“Home is the place that, when you have to go there, they have to take you in…” Robert Frost
This is perhaps the most famous and oft-quoted line about people and families, but I want to be honest and say that I do not believe it is true. It is certainly not true for me. I never had to go there, and never would go there, and if I did, they would not have taken me in. They never did.
At Christmas, I wrote to write about families for the people who cannot accept such romantic notions of them, especially during the holidays, where the pain of family can be searing. In the Corporate Nation, we are spoon fed the idea of the happy, perfect and accepting family gather at Christmas.
I am happy that this is true for so many people, but also know that it is not true for so many people, and many need relief from that stereotype, which makes many feel inadequate or worse. I call it the Unattainable Family, the marketed family, the Disney Family. Real life is not a marketing idea.
This is a joyous time of year for many people, and a painful time of year for many people. Maria and I have struggled with the promise and reality of family all of our lives, and this struggle is never more clearly revealed than during the holidays, a time for families to gather, and a time for some of great difficulty.
I believe family is a complicated issue that can never fully be resolved or understand. We can’t really discharge our families, but we can and do replace them. We can also, if we have to, leave them behind and go off on our own to heal and find real connection. When family works, it is a beautiful thing.
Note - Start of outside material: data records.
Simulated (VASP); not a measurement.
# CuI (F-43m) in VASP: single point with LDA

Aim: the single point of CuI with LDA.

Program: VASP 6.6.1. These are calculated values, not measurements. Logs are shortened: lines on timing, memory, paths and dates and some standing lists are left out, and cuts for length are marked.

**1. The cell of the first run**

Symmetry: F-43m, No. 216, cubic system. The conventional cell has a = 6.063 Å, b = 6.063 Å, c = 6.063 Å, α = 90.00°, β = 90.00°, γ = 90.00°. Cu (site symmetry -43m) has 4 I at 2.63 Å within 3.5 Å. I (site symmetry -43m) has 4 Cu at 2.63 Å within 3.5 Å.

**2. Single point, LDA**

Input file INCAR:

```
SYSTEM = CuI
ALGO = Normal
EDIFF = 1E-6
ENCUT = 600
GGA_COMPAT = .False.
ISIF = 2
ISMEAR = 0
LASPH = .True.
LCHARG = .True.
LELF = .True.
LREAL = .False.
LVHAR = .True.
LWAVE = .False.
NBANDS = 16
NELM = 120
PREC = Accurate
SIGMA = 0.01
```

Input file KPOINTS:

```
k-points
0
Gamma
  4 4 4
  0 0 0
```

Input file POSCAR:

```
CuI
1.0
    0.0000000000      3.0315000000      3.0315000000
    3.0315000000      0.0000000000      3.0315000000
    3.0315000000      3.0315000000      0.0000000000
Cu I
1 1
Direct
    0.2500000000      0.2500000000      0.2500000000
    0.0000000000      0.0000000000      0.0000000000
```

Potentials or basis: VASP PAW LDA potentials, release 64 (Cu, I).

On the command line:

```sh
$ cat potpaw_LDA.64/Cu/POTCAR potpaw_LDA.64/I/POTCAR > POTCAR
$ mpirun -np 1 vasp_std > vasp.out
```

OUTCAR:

When it doesn’t work, it can be a nightmare. The holidays seem to bring on the nightmare for some people.
I think the real problem is a question of expectations. The Disney idea of Christmas is perhaps the dominant one, the idea of the perfect, peaceful, loving and wholesome family, portrayed again and again during the holidays eating, talking, sitting in a beautiful living room.
My family portrait in the holidays would be quite different, a gathering of angry and hurt people, often tearing one another to pieces. It seemed that nobody who was there wished to be there, and nobody ever seemed to grasp that they didn’t really have to be there.
I became one of those people. I left my family behind, except for one member of it, and resolved to protect my new family from what I believed to be a contagion. I left my family behind, I could not be with them. It is not something I could or would ever recommend to another person, these things are personal, but I often think of the depressed and troubled people who tell me they dread family gatherings and wish they never had to go to one.
I don’t tell them what I am thinking. They don’t have to go. I know a lot of people who break away, and they live and survive, even thrive. That’s the thing about taboos, they exist to be broken. But that is not something for me to tell other people, one has to come to it internally, on their own.
For people with troubled families, people like me and Maria, the holidays can be a raw wound. I can’t speak for her but for me it is a reminder of my broken family, and of the pain and sorrow we caused one another. Family casts a shadow over the holidays, and it sometimes darken the skies.
I believe that in the real world, I don’t have to go anywhere, and if I do, it is not family I would turn to, there are other people in my life – my new family, I guess – who would happily me in, and not because they have to, but because they want to.
Liberty’s foundation is free will, and when we have to do things we don’t wish to do, we are not free. I am truly happy for the people who find the holidays meaningful, loving and restorative, I wish them every bit of happiness. For those who don’t want to go, and dread going, I am thinking of you this weekend. You are not alone.
Free will and choice are the things that separate human beings from every other living thing. They are sacred gifts, many believe they are the manifestations and revealed gifts of God. It is a tragedy to throw them away.
Maria and I are learning to make our Christmas and other holidays meaningful and precious to us. They are about love and compassion and freedom and authenticity, about being ourselves and caring for one another. About the freedom to be honest and true. For us, anything else is about obligation, a kind of social slavery. I do envy the happy families this holiday, I often wish I could be one of them. But I also know that I could never go back, only forward.
Home is the place you go to because you wish to go, because it is a safe and loving place. Nobody has to take you in, it means nothing to me if they have no choice.